Austin celebrates King legacy

January 19, 2011

AUSTIN, Texas--Martin Luther King Day festivities brought out a diverse crowd of more than 5,000 Austinites to celebrate King's legacy on January 17.

The crowd rallied at the statue of Martin Luther King Jr. on the University of Texas campus before starting off on the long march across I-35 to the historically Black Huston-Tillotson University.

Numbers of activist groups were represented in the crowd, trying to connect King's activism to their current struggles against deep budget cuts in state services, public universities and local school districts. Texas State Employees Union outreach coordinator Mimi Garcia explained:

We represent thousands of state workers in Texas and at universities who meet people's basic needs. We are out because civil rights are important to the union--the work that we do is not only for employees but also to maintain services to people in need. MLK reminds us of the fight for equality and justice for all people.

State services are on chopping block, $27 billion [is being] cut. State workers [are] being laid off at universities and in services, and there's a "cuts-only" attitude that says you don't matter. We need to find a way to make this a priority because at the university, if we are cutting ethnic studies and other areas, we're going to be ill-prepared for the future.

Union member Mariano Conti said, "Martin Luther King talked about economic inequality and racial justice. I saw a graph of state contributions to education. Now they're budget cutting, and schools are getting less and less. It's getting to where we will have no more public institutions."

Nine primary schools in Austin have been targeted by the school board for elimination, and parents, students and community members have joined forces to defend them.

Zilker Elementary parent Miriam Martuza described how communities were mobilizing after an Austin Independent School District task force report recommended the closings. "It's really short-sighted. The schools targeted are really diverse racially and economically," she said. "Their priority is 'efficiency', which really means 'big box' elementary schools. They think we're like a starfish, and you can cut off an arm."

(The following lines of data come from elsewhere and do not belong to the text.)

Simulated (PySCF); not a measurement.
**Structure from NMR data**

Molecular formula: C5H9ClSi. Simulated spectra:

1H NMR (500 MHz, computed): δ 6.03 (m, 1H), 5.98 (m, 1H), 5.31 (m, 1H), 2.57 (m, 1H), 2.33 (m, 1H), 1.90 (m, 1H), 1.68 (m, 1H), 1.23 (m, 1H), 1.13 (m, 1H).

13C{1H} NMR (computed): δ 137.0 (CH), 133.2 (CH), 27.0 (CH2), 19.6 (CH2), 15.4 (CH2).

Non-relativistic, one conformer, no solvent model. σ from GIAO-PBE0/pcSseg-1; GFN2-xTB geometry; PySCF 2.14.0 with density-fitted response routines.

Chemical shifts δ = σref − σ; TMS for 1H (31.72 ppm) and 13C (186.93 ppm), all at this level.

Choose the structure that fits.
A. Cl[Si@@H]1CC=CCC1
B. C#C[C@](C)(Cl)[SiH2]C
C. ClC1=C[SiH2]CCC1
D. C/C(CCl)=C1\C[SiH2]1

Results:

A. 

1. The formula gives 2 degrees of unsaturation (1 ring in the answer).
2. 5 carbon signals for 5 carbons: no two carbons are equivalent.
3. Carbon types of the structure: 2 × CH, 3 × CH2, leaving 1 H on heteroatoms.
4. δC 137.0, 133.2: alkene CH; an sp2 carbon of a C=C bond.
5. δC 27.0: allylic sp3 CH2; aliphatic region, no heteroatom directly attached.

Parents and students from Pease Elementary, one of the targeted schools, had a contingent in the march. One family told me that three generations of their family had gone to Pease. While we were talking, a man and his first-grade daughter approached to tell us she was enrolled at Pease. Her father, Bryan Bernard Taylor, praised the school as unique and special, diverse and rated as exemplary. "Like Martin Luther King," he said, "we have to fight to preserve diversity.

Terry Adams, a member of the Austin chapter of the Campaign to End the Death Penalty commented:

MLK was a revolutionary, and all revolutionary ideas are connected. It's about standing up to power, and he never backed down, equivocated or apologized. When someone has that kind of moral courage, you have to show up. The death penalty was an issue that he took up. Why are we spending money on capital punishment, on war, when there are people in need?

Antiwar groups were also present. Heidi Turpin, a member of Code Pink-Austin wanted to remind marchers that King had spoken out for peace and social justice. "We can't deliver justice in a war economy that's so damaging," she said. "So much money spent on war could educate all of the young people here and many more. Instead, the military has become a jobs program that pushes young people to do things against their conscience."

Turpin put the day in the context of the recent shootings in Tucson, Ariz., explaining that her fear was that in the aftermath, all activism was being demonized as violent. "We are peaceful, but believe in challenging the system. We had some plans for actions, but people have become more cautious. That really worries me, that it will damage the right to protest."